RANLP 2019

Tutorial schedule

The main RANLP conference will be preceeded by two days tutorials delivered by distinguished lecturers:

Preslav Nakov (Qatar Computing Research Institute, HBKU)
Valia Kordoni (Humboldt University of Berlin)
Antonio Miceli Barone (University of Edinburgh) and Sheila Castilho (Dublin City University)
Vlad Niculae and Tsvetomila Mihaylova (Institute of of Telecommunications, Lisbon)

We plan 4 half-day tutorials, each with duration of 220 minutes, distributed as follows: 60 min talk + 20 min break + 60 min talk + 20 min break + 60 min talk.

	Morning	Afternoon
August 31	9:30 – 13:10 Tutorial 1: Fact Checking: Truth Seeking in the Age of Disinformation	15:00 – 18:40 Tutorial 2: Deep Learning for Metaphors and Idioms
September 1	9:30 – 13:10 Tutorial 3: Neural Machine Translation	15:00 – 18:40 Tutorial 4: Latent Structure Models for NLP

Tutorials

Fact Checking: Truth Seeking in the Age of Disinformation

Preslav Nakov (Qatar Computing Research Institute, HBKU)

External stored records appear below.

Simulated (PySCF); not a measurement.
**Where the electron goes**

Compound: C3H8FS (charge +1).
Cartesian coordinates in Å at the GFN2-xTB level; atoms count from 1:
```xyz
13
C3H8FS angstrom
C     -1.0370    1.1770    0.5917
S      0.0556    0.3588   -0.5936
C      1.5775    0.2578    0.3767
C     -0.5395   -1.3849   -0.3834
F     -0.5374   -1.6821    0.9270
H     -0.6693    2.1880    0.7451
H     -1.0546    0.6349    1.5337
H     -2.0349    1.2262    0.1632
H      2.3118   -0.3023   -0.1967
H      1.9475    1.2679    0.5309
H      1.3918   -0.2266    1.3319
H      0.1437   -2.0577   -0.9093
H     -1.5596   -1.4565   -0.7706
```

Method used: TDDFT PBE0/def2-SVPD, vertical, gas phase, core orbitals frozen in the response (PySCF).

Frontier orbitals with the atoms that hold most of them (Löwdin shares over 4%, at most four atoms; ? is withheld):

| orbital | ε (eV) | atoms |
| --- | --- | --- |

Summary: The rise of social media has democratized content creation and has made it easy for everybody to share and spread information online. On the positive side, this has given rise to citizen journalism, thus enabling much faster dissemination of information compared to what was possible with newspapers, radio, and TV. On the negative side, stripping traditional media from their gate-keeping role has left the public unprotected against the spread of misinformation, which could now travel at breaking-news speed over the same democratic channel. This has given rise to the proliferation of false information that is typically created either (a) to attract network traffic and gain financially from showing online advertisements, e.g., as is the case of clickbait, or (b) to affect individual people's beliefs, and ultimately to influence major events such as political elections. There are strong indications that false information was weaponized at an unprecedented scale during the Brexit and the 2016 U.S. presidential campaigns, and it has been suggested that this has posed the Dawn of the Post-Truth Era. "Fake news", which can be defined as fabricated information that mimics news media content in form but not in organizational process or intent, became the Word of the Year for 2017, according to Collins Dictionary. Thus, limiting their spread and impact has become a major focus for computer scientists, journalists, social media companies, and regulatory authorities.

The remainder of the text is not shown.